Let $A=\{a_1, a_2, . . .\}$ be a countable subset of R and let λ be the Lebesgue measure on $(\mathbb R,\mathcal M)$. Define for each $k ∈ \mathbb N$
$$U_k =\bigcup_{n=1}^{\infty}(a_n−\frac{1}{2^{n+k}},a_n+\frac{1}{2^{n+k}})$$
Let $N =\bigcap_{m=1}^{\infty}(U_m)$
Show that $λ(N) = 0$.
I'm not sure how to start really:
I assume $$λ(\bigcup_{k=1}^{m}(U_k)) = λ(U_m) \leq \sum_{k=1}^{m}\sum_{n=1}^{\infty}(a_n−\frac{1}{2^{n+k}},a_n+\frac{1}{2^{n+k}})$$
by subadditivity. How do I show that $λ(N)=\bigcap_{m=1}^{\infty}(U_m) = 0$?

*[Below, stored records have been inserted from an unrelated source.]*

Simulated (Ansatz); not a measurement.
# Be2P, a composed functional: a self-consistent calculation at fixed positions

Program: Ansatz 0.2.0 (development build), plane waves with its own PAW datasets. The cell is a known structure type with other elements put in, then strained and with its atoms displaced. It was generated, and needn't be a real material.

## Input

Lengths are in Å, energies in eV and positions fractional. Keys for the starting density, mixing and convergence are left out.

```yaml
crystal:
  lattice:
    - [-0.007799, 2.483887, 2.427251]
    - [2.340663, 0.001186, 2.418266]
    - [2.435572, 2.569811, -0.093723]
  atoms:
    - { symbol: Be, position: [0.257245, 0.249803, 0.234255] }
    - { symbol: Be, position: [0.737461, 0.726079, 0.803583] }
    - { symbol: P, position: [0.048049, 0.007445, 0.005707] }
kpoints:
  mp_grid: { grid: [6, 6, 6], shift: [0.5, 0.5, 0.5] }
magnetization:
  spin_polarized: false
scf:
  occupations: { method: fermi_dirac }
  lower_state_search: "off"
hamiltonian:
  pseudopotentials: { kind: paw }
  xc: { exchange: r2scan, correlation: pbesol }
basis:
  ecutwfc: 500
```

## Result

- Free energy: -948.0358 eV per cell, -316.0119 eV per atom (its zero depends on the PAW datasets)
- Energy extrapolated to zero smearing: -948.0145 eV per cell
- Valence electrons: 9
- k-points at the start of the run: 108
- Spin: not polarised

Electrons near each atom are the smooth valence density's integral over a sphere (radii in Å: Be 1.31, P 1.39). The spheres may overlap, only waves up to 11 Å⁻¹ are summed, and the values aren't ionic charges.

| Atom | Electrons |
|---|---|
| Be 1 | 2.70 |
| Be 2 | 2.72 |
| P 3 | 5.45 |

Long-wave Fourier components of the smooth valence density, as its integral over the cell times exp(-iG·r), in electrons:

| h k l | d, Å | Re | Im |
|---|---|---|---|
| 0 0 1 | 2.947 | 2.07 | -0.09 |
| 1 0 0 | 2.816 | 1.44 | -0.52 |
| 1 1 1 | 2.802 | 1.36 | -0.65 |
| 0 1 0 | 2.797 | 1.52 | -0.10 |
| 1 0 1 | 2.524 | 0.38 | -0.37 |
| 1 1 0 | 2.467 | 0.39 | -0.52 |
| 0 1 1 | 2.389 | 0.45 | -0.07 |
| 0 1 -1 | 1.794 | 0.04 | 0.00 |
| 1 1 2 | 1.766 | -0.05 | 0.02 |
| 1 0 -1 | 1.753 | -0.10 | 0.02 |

Please explain step by step as I am not experienced with this
For every $k\in\{1,2,\dots\}$ we have:$$0\leq \lambda\left(N\right)\leq\lambda\left(U_{k}\right)\leq\sum_{n=1}^{\infty}\lambda\left(\left(a_{n}-\frac{1}{2^{n+k}},a_{n}+\frac{1}{2^{n+k}}\right)\right)=\sum_{n=1}^{\infty}\frac{2}{2^{n+k}}=2^{1-k}$$
This can only be true if: $$\lambda\left(N\right)=0$$